How have we used our 100 words this week?

100 word challenge week 5 by Charlie D

Long, long ago the was a knight called Kitty. He slayed the tiny to the giant the skiny to the fattest he could slay anything. One day Kitty was eating a hearty breakfast of cat food. As he looked around a giant fat Elephant Rat tried to attack him. He ran to his time machine and went to 2014 to get the nerd. After that the nerd and him went to destroy this evil and ugly Dragon. It took 20,000,000 hits before the Dragon died and stayed dead forever. The end

Posted by on September 30th, 2014 at 1:47 pm and tagged  | Comments & Trackbacks (5)

5 Responses to “100 word challenge week 5 by Charlie D”

  1.   Helen Whittaker Says:

    You story starts really well Charlie. I thought it was very clever how you wrote ‘ the tiny to the giant and the skinny to the fattest. You have a really super imagination . Your sentence punctuation makes your writing easy to read and enjoy. Well done.

  2.   Helen Whittaker (team 100WC) Says:

    oops I was so excited reading your story I forgot to write team 100 WC!

  3.   Mr Addison Says:

    How did he destroy him? Just by hitting him? How could you describe this in a better way?

  4.   H0pefulmummy (team 100wc) Says:

    Hi, Charlie. I think that you open your story really well – watch for “the” and “there” though! Your punctuation helps me read the story and follow what is happening. I think that you could make this even better by adding wow! words (or adjectives) and and different verbs – this would add drama to your story and make it even more exciting. Keep on writing!
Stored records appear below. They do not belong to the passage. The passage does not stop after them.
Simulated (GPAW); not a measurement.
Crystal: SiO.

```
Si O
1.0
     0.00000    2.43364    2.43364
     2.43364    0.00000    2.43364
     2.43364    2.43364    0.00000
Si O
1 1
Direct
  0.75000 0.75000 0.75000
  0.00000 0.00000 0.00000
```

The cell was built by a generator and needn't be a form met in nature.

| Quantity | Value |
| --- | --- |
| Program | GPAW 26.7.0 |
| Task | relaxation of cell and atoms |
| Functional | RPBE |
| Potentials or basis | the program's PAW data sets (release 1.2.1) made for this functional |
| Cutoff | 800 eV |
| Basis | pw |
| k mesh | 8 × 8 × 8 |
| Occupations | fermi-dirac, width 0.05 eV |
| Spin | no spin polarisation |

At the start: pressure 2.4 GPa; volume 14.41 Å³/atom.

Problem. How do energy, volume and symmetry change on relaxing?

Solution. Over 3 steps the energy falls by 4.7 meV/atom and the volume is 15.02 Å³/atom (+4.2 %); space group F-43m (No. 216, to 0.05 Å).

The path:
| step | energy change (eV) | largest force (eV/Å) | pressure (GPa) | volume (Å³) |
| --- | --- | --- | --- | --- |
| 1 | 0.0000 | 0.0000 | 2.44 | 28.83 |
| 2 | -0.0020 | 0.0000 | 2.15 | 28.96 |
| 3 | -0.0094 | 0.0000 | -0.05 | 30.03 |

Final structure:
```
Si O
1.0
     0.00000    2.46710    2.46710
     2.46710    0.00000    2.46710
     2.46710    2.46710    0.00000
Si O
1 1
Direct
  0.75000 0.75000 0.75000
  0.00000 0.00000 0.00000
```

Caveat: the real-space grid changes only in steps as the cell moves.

  5.   Vanessa team 100, France Says:

    Well done, Charlie – I really enjoyed your piece of writing. It is well punctuated and therefore easy to read. Try to read your work through and correct any obvious mistakes (‘the’ and ‘there’) and maybe incorporate or change some stronger descriptive words. I’m not sure if Kitty and the nerd are attacking a dragon or the rat – so a final reading check could sort out any discrepancies which may confuse the reader. However, the story began very well and shows a good imagination! Good luck with your next challenge!